How Yoga Improved My Life

How Yoga Improved My Life - Sarah Shannon

Celebrating International Yoga Day

Today is International Yoga Day. It’s also the Summer Solsctice, the longest day of the year. My favourite time of year.

I guided a class on the rooftop of Brown Thomas today to celebrate the day with lululemon and Brown Thomas; and over seventy other beautiful souls who came along. The theme of the celebration was “Yoga Changed My Life”.

That statement sounds big and dramatic, almost drastic. But change doesn’t have to be big. Often the most important changes are the small subtle ones. The tiny, incremental changes that lead to big ones.

One lady at the event today told me she turned 60 last week; she said that today was her first ever yoga class. She said she’s living life to the full and trying everything she’s ever wanted to. She was buzzing. Another girl talked about the feeling of community she gets from going to yoga classes. The connection to other people. Two girls who came to the class together said they’ve bonded through yoga after bumping into each other at WellFest earlier in the Summer.

Yoga for me brings small incremental changes into my life everyday; and together they have made up the big changes in my life. A change with the way I connect with myself and others; a change in the way I see the world. A change in what I work as and a change in the way that I live my life.

While working as a solicitor I found yoga. I started to practice weekly and then daily. It taught me how to sit still and how to be quiet. To stop thinking, worrying and questioning. At the peak of my confusion and feeling dissatisfied with my career, I started a ritual at the end of my yoga practice. After lying in Savasana, when I sat cross-legged in a moment of meditation before closing the practice, I would place my hands over my heart and say silently “I am listening. Tell me what you want me to do”.

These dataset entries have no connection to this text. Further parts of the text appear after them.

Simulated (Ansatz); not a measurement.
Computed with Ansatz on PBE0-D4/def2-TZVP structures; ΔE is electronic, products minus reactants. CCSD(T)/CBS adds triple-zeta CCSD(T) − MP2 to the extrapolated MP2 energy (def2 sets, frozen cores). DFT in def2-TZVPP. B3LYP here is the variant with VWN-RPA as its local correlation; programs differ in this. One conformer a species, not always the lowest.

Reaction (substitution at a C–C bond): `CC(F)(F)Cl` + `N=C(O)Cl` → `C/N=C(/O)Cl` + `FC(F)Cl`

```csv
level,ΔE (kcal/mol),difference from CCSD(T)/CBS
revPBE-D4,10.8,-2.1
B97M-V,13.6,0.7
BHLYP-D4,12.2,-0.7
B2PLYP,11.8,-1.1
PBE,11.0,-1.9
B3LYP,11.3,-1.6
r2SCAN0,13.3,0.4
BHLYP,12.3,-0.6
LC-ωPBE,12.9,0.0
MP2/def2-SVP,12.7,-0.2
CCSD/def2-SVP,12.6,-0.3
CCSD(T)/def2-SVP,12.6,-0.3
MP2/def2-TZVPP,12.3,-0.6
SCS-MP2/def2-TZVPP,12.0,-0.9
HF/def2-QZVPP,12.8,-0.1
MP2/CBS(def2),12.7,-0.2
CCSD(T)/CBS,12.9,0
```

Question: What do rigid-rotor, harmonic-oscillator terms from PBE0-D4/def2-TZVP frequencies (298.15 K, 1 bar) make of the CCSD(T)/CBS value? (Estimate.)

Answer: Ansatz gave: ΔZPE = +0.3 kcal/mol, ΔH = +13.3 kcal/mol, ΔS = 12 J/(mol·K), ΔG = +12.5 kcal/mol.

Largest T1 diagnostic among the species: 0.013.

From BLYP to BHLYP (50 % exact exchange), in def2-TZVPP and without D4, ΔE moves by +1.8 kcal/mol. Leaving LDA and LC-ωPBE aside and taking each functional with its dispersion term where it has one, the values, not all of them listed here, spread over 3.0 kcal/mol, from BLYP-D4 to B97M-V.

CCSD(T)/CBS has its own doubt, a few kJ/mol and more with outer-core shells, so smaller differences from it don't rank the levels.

I didn’t hear a voice, or a choir of angels. And I didn’t receive some divine intervention. What I did get was a practice and a ritual that allowed me to get past my mind. That allowed me to be still and quiet and to listen to my internal voice. That voice of knowing, the inner compass. Our intuition.

There’s a beautiful quote by Rumi:

Let yourself by silently drawn by the strange pull of what you really love. It will not lead you astray”.

My yoga practice allowed me to be still  and quiet so that I could hear and feel that pull. The pull to leave my job to go in search of something else.

And yoga continues to do this for me. When I feel lost or unsure of what to do next or what to plan. I ask my inner knowing. I try not to ask a direct question with a yes or no answer. And I avoid asking the question out loud, or in public, for now. Instead I try ask an open ended question; silently at the end of my practice, I ask “where do you want me to go?”, “what do you want me to do?”. And then I sit and I am quiet. I practice this over days or months until the next step reveals itself.

Admittedly, this is not always as serene as it sounds. The over-thinking and over-analysing mind still makes various and intermittent guest appearances in my life.  It can be frustrating trying to work things out. And it’s hard to know if you are doing the right thing, in the right job, in the right place, with the right person or at the right stage of your life. And when you’re frustrated and confused this is the hardest time to sit and listen. This is where the yoga practice can save the day.

By twisting and bending the body in yoga postures, we still the mind. And when the mind is still we can connect to our inner knowing. We can begin to listen and to trust our gut, our intuition and our instinct. Whatever you want to call it. Trust that there is a force within us, bigger than our mind, that is guiding us.

Yoga has helped me to let go of mind control, to go with the flow, to sit and listen and let myself be silently drawn by the pull of what I love.